On Tuesday morning, shortly after three Palestinians were killed in a counterterrorism operation in the West Bank city of Nablus, a Hamas spokesman in Gaza, Hazem Qassem, said, "it is clear that we are in a new phase of the conflict with the occupation, the main goal of which is taking the fight to the West Bank."
This statement is not particularly surprising. It is no secret that Hamas has been attempting for quite some time to incite the Palestinians in the West Bank to carry out terror attacks against Israeli targets.
What is more surprising is the fact that a little over a day after the ceasefire between Israel and the Islamic Jihad in Gaza was brokered by Egypt, Qassem refrained from using the word "Gaza" in his long statement about vowing to continue the fight of "the resistance".
The general approach Hamas has adopted recently is very similar to the segregation policy Israel imposed on Gaza over a decade ago - only in reverse. In other words, Hamas wants to maintain peace in the Palestinian enclave, while in the West Bank the goal is to generate as much tension and violence as possible, which they believe will weaken the Palestinian Authority - as part of its preparations for "the day after" Palestinian President Mahmoud Abbas.
For the time being, Israel isn't even at the top of Hamas' priorities. Its main goal is to weaken the PA and Abbas' Fatah faction as much as possible, while boosting its own popularity in every city, village, or refugee camp in the West Bank.
During the latest flare-up between the Islamic Jihad and Israel, Hamas seemingly took on the role of the observer enjoying the spectacle. Palestinian sources in Gaza, however, told Ynet that "there was a lot of pressure coming from Hamas for the Islamic Jihad to agree to the ceasefire. Otherwise, why would they have stopped?"
According to the same sources, the trigger for that was Islamic Jihad's errant rocket launches, which killed over a dozen Palestinians in the three-day campaign.
In the first such incident on Saturday night, an Islamic Jihad rocket hit a group of civilians in the Jabalia refugee camp, killing six, including four children. The next day, in the same area, another misfired rocket killed five children and teenagers. In the third incident - which was probably the "straw that broke Hamas' back" - a rocket hit a Hamas policeman and his three children, killing them in the area of the Bureij refugee camp in the center of the Strip.
From that moment, Hamas' leadership, including that residing abroad, made it clear to Gaza's second largest terror group it must agree to the truce.
Can Hamas become a partner in keeping the Gaza border quiet? Some officials in Israel believe so. However, those officials must understand that Hamas didn't change its ultimate goal - destruction of Israel. It only changed its set of priorities and destroying Israel is no longer at the top - for now.
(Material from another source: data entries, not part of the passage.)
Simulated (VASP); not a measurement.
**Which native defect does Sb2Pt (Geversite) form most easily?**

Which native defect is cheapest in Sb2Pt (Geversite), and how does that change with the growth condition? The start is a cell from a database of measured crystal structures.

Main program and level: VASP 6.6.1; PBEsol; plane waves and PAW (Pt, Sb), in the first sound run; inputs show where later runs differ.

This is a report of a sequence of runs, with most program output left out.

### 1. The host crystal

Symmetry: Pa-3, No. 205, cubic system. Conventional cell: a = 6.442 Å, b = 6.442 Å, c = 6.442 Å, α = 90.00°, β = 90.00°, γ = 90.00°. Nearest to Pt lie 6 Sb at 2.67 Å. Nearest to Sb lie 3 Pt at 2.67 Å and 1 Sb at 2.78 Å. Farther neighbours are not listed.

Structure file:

Hamas feels that at the moment there is an extraordinary opportunity for them to reach economic understandings with Israel without having to make any political concessions - which the PA has failed to do in the West Bank.
Gaza rulers "smell blood" in the West Bank, where the weakened PA is embroiled in corruption and internal battles over who will be Abbas' successor. The PA is also losing its sovereignty in areas of Nablus and Jenin, which have turned into terror hotbeds.
Hamas sees all of this as an opportunity to amplify the anarchy (fauda in Arabic), which they hope will result in the downfall of Abbas and his regime.
But Hamas is not the only contributing factor to the current reality. The Israeli policy that nurtures the relationship with Hamas in Gaza (not directly, of course), while ignoring the deteriorating ties with the PA will only worsen the situation.
The recent, almost daily, clashes between Israeli forces and Palestinian gunmen in Jenin, Hebron and Nablus is what "the day after" Abbas will look like.
According to security establishment's data, in 2021 there were 104 significant terror attacks in the West Bank. While in 2022, some 97 attacks have already been recorded. In 2015, the number of significant terror attacks stood at 216 in the West Bank, but only 12 were shootings. In the first half of this year, on the other hand, 41 shooting attacks have already been recorded.
These numbers show that militants from various terror organizations in the West Bank that disappeared throughout the years are now back, and they are more dangerous than before. Those are the same armed Palestinians who rained chaos in the West Bank and inside Israel between 2001-2007, and carried out hundreds of deadly terror attacks.
Now, it seems, the fauda is back.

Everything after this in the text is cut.